Monday, December 13, 2010

One Man’s Realistic Backup Strategy

Michael B. Johnson (via Daniel Jalkut):

[For] less than $300, you can have a pretty fool proof backup scheme for all but the craziest home setup. I have, I like to think, one of the crazier home Mac setups, and so I thought I’d share my current specifics.

I also recommend the Western Digital Caviar Green drives for backups. With 2 TB bare drives now at $90 and a variety of good “toaster” docks to choose from, there’s little excuse not to rotate through several hard drive clones.

9 Comments RSS · Twitter

Alternately, that'd be 6 years of unlimited online backups with CrashPlan, with absolutely no attention required beyond the initial installation, increased home power costs, etc.

I say that as a professional sysadmin with plenty of experience doing this sort of thing; the main take-home lesson these days: getting backups right is *HARD* (particularly when you consider the way data can silently rot, disks lie about media health, etc.) and it's difficult to justify the infrastructure costs on a small scale since your bootstrap costs are so high.

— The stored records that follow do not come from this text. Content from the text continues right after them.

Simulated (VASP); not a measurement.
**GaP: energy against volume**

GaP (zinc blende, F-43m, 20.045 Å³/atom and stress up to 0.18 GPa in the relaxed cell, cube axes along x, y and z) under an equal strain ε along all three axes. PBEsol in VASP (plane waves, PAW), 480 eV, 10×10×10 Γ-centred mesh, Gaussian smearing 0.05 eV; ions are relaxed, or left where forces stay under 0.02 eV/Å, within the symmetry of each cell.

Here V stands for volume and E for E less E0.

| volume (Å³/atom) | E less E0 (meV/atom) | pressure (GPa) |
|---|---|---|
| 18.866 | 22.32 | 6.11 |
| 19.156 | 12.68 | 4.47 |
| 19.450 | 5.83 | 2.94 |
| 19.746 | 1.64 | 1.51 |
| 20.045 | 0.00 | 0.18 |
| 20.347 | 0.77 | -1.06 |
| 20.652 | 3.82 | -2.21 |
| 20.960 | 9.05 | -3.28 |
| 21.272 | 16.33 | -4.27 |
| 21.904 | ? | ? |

@Chris CrashPlan is great, but it’s no substitute for having a recent clone that you can switch to, instantly, when your drive dies. I shudder at the thought of how long it would take to restore; simply copying a terabyte of data locally takes long enough. You would need a bootable spare drive on-hand, anyway, if you want to restore from CrashPlan. So I see the two approaches as complementary.

"Alternately, that'd be 6 years of unlimited online backups with CrashPlan, with absolutely no attention required beyond the initial installation, increased home power costs, etc."

Huh? The way I calculate it is that 6 years of CrashPlan is "as low as $6/mo", which means 6 years of CrashPlan is "as low as" $432.

Two 2TB drives and a toaster cost me $160. (Newegg regularly has deals on 2TB drives for $70 shipped, if you check every so often.)

So I have two ways to get offsite backups for a multi-Mac site.

I went with the "two 2TB drives and a toaster" route over CrashPlan for a bunch of reasons:

- Cost
- Definitely don't want to run the CrashPlan software on all the Macs on my site.
- Don't want to spend the time figuring out if I can trust CrashPlan on reliability.
- Don't want to spend the time figuring out if I can trust CrashPlan on security.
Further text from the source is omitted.